Sunday, March 26, 2006

Bibliotheque Numerique Francophone

About a year ago, LanguageLog derided the reaction of the head of the National Library of France. Since then, there have been several tries to defeat the evil Google. As "La République Internationale des Lettres" writes in very sarcastic terms, there is yet another effort but this time only Francophone... No hurry though: "Le projet reste pour l'instant au stade de la réflexion." The project is still in its reflection stage.

Bibliothèque Numérique Francophone: "Après Gallica, après la Bibliothèque Numérique Européenne, cap donc aujourd'hui vers la Bibliothèque Numérique Francophone. Nul doute qu'avec ce chef d'escadrille visionnaire, les éditeurs et autres milieux professionnels moutonniers du livre français lancés derrière lui dans le combat anti-Google sont en train de participer activement au futur rayonnement des savoirs, de la culture et de la langue française sur internet. Qui parlait de déclin de la France?"

Monday, March 13, 2006

Found in Translation - Military Information Technology

Found in Translation - Military Information Technology: "Spurred by the military and intelligence communities’ growing need to translate and retrieve pertinent foreign-language intelligence, the Defense Advanced Research Project Agency has launched a program aimed at improving automated, searchable translations."

Tuesday, March 07, 2006

Speak It in Chinese, Hear It in English - Newsweek: International Editions - MSNBC.com

Speak It in Chinese, Hear It in English - Newsweek: International Editions - MSNBC.com: "A three-year EU project called TC-STAR is pumping €10 million into language-software R&D."
That's great - but - what's new in there? OCR? Siemens' MT (METAL)? In any case, everything seems to be two years away - even this statement is not new...

Sunday, March 05, 2006

IBM's research juggling act | Tech News on ZDNet

IBM's research juggling act | Tech News on ZDNet

Paul Horn, the director of IBM Research: It continues to be a big thing for IBM and for IBM Research, but it's not just WebFountain. The basic issues are, really, natural language understanding in general. What WebFountain was able to do, which made it powerful, was it would go in and would scan text documents on the Web and it would understand enough about what people were saying that you could query it about what people were saying. You could imagine that there's a lot of countries, including our own, that would care a lot about scanning documents and even open documents and crawling through them to see what people were saying. A lot of the early work on WebFountain was done in three languages--English, Arabic and Chinese--and you can guess who might sponsor that work.

WebFountain is an example of a natural language technology that allows you to essentially analyze from an intelligence point of view what people are saying, but the important point is that this is just a small piece of many, many problems that companies have and where you want to take advantage of natural language understanding, such as translating spoken English to Russian and back again.

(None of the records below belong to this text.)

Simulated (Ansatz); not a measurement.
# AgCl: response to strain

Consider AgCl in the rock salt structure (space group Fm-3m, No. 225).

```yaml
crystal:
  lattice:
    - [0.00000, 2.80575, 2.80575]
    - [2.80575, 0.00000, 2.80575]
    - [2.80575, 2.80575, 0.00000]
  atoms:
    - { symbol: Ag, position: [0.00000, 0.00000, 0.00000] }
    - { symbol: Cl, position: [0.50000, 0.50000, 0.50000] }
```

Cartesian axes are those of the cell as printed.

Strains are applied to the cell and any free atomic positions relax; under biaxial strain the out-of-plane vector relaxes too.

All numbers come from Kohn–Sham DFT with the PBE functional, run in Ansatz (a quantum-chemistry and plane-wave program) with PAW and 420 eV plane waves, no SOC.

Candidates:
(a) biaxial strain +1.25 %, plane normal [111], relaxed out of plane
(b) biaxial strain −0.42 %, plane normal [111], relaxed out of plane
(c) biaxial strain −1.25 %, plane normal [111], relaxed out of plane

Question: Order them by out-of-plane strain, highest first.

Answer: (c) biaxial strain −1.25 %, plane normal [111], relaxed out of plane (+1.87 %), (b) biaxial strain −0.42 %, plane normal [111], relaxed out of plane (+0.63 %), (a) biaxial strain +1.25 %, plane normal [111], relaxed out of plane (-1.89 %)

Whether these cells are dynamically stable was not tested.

We talked about call centers. Natural language understanding can be incredibly powerful, even if you've got a call center operator, just by monitoring the calls and trying to understand what the issues are. There's enormous amounts of natural language and analytic issues in how companies interact with their customers. WebFountain was a specific application of natural language and search technology, but it's just one.